DataFrames: convert column data type

Was looking around, but didn’t find an answer.

Specifically, I have a DataFrame and one column has data type Int64; it has the unique values 0 and 1 (meaning obviously false and true). What is the easiest quickest way to have the column including its entries converted to the boolean data type?

I thought about a kind of loop, but are there already existing functions available that I should know of?

More generally, please explain how to best tackle this (especially conceptually), if using a self-made solution.

My thought then might be to take the whole array/column, check every value, make a new array based on set conditions (if 0, make false; if 1, make true, etc.), mutate or add the new array into the dataframe.

2 Likes

df.int_col .== 1 will return a BitArray column

4 Likes

Very useful. Thanks.

A more general way to do this is (assuming the column is called x)

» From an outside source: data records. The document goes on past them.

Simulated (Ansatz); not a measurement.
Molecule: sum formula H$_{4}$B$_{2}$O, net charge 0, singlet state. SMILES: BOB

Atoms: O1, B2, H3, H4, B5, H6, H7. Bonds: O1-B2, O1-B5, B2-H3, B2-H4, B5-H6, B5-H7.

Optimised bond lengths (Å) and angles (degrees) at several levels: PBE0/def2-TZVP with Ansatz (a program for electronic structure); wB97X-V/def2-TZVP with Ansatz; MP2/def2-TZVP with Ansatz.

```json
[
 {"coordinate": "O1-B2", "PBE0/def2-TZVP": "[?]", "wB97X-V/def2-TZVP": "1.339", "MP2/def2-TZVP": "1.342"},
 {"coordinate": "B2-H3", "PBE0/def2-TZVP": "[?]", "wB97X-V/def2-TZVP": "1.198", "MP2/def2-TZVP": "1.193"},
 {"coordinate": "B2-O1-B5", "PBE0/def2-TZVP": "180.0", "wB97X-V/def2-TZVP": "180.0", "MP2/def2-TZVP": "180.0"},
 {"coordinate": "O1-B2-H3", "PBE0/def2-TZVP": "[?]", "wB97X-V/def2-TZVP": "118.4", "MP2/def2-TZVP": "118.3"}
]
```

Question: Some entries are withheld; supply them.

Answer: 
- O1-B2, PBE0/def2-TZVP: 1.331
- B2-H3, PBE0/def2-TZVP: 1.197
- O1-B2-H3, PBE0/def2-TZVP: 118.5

df[!,:x] = convert.(Bool,df[!,:x])
12 Likes

Thanks for the reply.

I suppose I can post this here, since it concerns a similar issue.

There is a dataframe. It has a String column with missing values. Its values are actually integers.

What is the most direct and easiest way to convert this whole column of String (with missing) to one of Int64 (with missing)?

I thought of your generic way, @tbeason, but it seems it requires more in this case. I thought there was a function to convert such strings to int, but I could be mistaken.

3 Likes

I’m getting some progress. I found the function parse().

Unfortunately parse doesn’t work with missings. You are looking for passmissing from Missings.jl.

julia> df.col = passmissing(parse).(Int, df.col)
2 Likes

Thanks.

I believe that you could just have

df[:,:x] = convert.(Bool,df[!,:x])

(notice that : instead of !) to avoid making two copies.

1 Like

My mistake, it has to be the other way around:

df[!,:x] = convert.(Bool,df[:,:x])

When I do
df[!,:x] = convert.(Int64,df[:,:x])
I get

ERROR: MethodError: Cannot 'convert' and object of type String to an object of type Int64

How to get this resolved ?

1 Like

You want parse.(Int64, df[:, :x])

3 Likes

My column is called
Id set as String, need to change it to Int64
and my column have 10 digit codes as entries

df[!,:Id] = parse.(Int64,df[:,:Id])

I get
ERROR: ArgumentError: invalid base 10 digit 'I' in "Id"

Could you copy and paste par of your column into this thread? You probably want tryparse which will return nothing if parse finds a column like "Id209.4", which can’t be parsed as a float.

my cloumns are:

Id_internal   |     Date
7483947898    |     2020-11-28
7475629104    |     2021-01-23
7384881913    |     2020-12-28

Both columns are set as integers but I would want to push the first into an Int64 and the second into a Date

Your problem is that the first row of your data frame is "Id_internal" and "Date".

How are you reading in your data? Perhaps you can change it so that your data doesn’t accidentally include the names of your variables.

Did you do my tryparse idea? That should fix it in the meantime. You can also do

df = df[2:end, :]

to get rid of the first row.

I tried
df[:2,:Id_internal ] = tryparse.(Int64,df[:2,:Id_internal ])
and
df[:2,:Id_internal ] = parse.(Int64,df[:2,:Id_internal ])

both gave me
ERROR: setindex! not defined for WeakRefStrings.StringArray{String,1}

I read my data as follow:
df_all = CSV.File("file.csv", delim = '\t' |> DataFrame
I then I create a df with what I need
df = df_all[[:Id_internal, :Date]]

What is the version of CSV.jl and DataFrames.jl you are using?

That is indeed a very odd error message. To be honest I don’t know exactly why you are getting it. But note that you should be writing df[:, :Id_internal], not df[:2, :Id_internal]

cc @quinnj for why the user might have gotten such an odd error. I can’t replicate it.

This is old, deprecated, syntax. Its a concern that people are still finding this syntax in tutorials. Can you please post a link to the guide you are using to learn DataFrames?